Ali M
Ali M

Reputation: 47

Dereferencing through pointer and incrementing gives a different value and decrements it instead C++

I was trying to do some experiments with pointers in C++, I did understand the concepts of precedence a bit but the following program is mingling with my mind and am unable to comprehend it

CODE:

#include <iostream>
using namespace std;

int main() {

    int x = 9;  
    int* ptr = &x;

cout << "The value of x is " << x << endl << "The value of ptr is " << ptr << endl << *ptr << endl << (*ptr)++ << endl << (*ptr)++ << endl << (*ptr)++ << endl;

    return 0;
}

in this program gave the initial value to x as 9 and i expect the compiler to give me value of x as 9 and then increment it using pointers so i expected the answer to be as 9,Address,9 ,10,11,12 but instead the answer i get in every compiler is that the value of x is 12 and rest is like this 12,Address,11,10,9 Please help me understand this am a newbie in C++

Upvotes: 1

Views: 203

Answers (3)

john
john

Reputation: 87959

This has nothing to do with precedence but with order of evaluation. You are assuming that the order of evaluation is left to right, but this is not true. As you can see, in your case, it's right to left.

However this is an area where C++ has changed. With the C++17 version the rules for expressions such as the above where changed to guarantee left to right order of evaluation. So if you can, use the compiler options that forces version C++17 and you should see the result change.

Left to right order of evaluation is not guaranteed everywhere, for instance given A + B, it still could be A before B or B before A. Full details can be found here.

Upvotes: 4

Arty
Arty

Reputation: 16747

Use ++(*ptr) instead of (*ptr)++ to achieve result that you want.

++x increments value of x and then returns new incremented value, while x++ increments x but returns previous value (copy) of x.

And according to your expectations to have 9, Address, 9, 10, 11, 12 you really wanted to have behavior of ++x hence using of ++(*ptr) is needed.

You can see corrected code in action here online.

Update.

In fact it appeared to be that same code even with pre-increment ++(*ptr) behaves differently on different compilers, my MSVC 2015 and 2019 outputs 12 addr 12 12 12 12 and if I use /std:c++latest flag in MSVC then output is correct expected 9 addr 9 10 11 12, so behavior changed in C++11 or later.

So it means that behavior of such expressions is UNDEFINED meaning that it is different and maybe even random on different compilers.

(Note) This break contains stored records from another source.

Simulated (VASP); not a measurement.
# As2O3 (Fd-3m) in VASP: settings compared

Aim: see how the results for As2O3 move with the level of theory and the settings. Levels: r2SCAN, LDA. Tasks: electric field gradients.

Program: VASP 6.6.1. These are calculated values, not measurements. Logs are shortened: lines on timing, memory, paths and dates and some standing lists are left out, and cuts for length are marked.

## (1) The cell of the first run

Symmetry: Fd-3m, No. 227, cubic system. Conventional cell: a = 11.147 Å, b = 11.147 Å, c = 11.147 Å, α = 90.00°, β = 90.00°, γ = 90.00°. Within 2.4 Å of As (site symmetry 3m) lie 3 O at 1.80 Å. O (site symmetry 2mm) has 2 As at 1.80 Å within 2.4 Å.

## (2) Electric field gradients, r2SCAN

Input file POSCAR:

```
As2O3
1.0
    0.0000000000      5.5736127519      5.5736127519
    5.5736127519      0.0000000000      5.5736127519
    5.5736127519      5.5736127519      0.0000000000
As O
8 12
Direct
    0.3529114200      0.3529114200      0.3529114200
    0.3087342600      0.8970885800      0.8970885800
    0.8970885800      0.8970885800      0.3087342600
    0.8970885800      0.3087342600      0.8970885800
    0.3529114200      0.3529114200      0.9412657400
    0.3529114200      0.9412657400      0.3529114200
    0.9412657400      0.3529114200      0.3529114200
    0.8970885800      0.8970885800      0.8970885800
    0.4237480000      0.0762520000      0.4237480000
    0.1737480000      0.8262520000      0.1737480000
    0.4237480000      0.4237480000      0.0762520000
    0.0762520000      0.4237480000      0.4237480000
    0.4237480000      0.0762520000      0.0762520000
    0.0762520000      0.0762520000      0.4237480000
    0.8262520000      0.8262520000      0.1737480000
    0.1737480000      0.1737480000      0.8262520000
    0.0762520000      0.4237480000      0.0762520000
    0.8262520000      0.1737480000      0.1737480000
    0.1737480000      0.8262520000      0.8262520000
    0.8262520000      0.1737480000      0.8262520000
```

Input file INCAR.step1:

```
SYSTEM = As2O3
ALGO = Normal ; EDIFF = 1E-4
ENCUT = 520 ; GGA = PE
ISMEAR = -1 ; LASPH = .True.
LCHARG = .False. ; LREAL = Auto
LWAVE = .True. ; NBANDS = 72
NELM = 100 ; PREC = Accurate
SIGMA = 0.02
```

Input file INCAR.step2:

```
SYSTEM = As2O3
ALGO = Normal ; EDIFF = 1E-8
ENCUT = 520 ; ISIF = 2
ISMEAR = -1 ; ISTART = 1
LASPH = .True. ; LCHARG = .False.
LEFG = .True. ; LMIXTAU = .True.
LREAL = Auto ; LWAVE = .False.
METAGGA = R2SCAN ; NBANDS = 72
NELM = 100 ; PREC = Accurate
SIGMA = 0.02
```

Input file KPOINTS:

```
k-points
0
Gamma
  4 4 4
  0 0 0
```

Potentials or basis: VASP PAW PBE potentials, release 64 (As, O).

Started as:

So you need to definitely avoid such expressions if you want compatibility in all versions of compilers. Or use /std:c++latest for MSVC and similar flags for other compilers, to force using latest C++ standard.

To avoid problems you may store incremented results into separate variables or array and then output it to cout.

Upvotes: 0

guapi
guapi

Reputation: 123

This is an undefined behavior.

For more detailed information, you can go to this post: What made i = i++ + 1; legal in C++17?